R.A.P.: That sounds good, but for many Production Directors there just simply isn't the time to spend an hour traveling to and from a client's business, then another hour with the client. Where's the compromise?
Tom: Maybe you don't go to the client that's a half-hour away. You see the client that's ten minutes away and have lunch with him. Get a salesperson to throw a party for her clients at a bar where she's got trade. Go to that party and get the salesperson to introduce you to all her clients and talk with them. Or just call them on the phone. There's a lot of ways to contact them and get close to them.
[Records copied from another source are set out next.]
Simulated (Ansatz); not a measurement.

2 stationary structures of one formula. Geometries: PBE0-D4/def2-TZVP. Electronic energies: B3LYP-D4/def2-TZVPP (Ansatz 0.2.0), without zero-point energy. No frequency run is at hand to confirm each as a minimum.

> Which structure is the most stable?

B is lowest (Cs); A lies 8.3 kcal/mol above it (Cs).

Guys that have been doing this for a long time know that it works. These have got to be goals that everybody makes for themselves. Maybe you do it on the weekends. It's a very easy thing to do, and it's really painless because all you're doing is going out to meet somebody and talk about what they do. It's one of the easiest parts of the job there is. Then, once you demonstrate the power of getting close to the clients and what it really means to the business, you can go to the GM and say, "Boy! PR is really becoming an important component of my job, and I'm really getting bogged down with all these dubs. Do you think I could bring an intern in to do dubs for me or help me with my filing and clerical things?" Then, just build it up from there. Extend yourself and create the need, and demonstrate how it will pay for itself. I think you'll find that General Managers are a lot easier to deal with in that environment.

Tell your GM, "You know, I've gone to these two clients and they went from being $450 a month clients to $900 a month clients, and that was just the two guys I went and visited. Mr. GM, if I could go and visit four, by having a little help, who knows what that would bring? I think it's pretty clear what I've demonstrated and what I can do on my own. What I really need is some help so I can do more of this and bring more money into the radio station." You've got to be a salesman, understand the process of sales and speak the GM's language.

Of course, everything I'm talking about means more work, but that's going to be the difference between making the big bucks in the big markets and just being a tape head for the rest of your gig until you finally just hate it, get pissed off, and get into something else.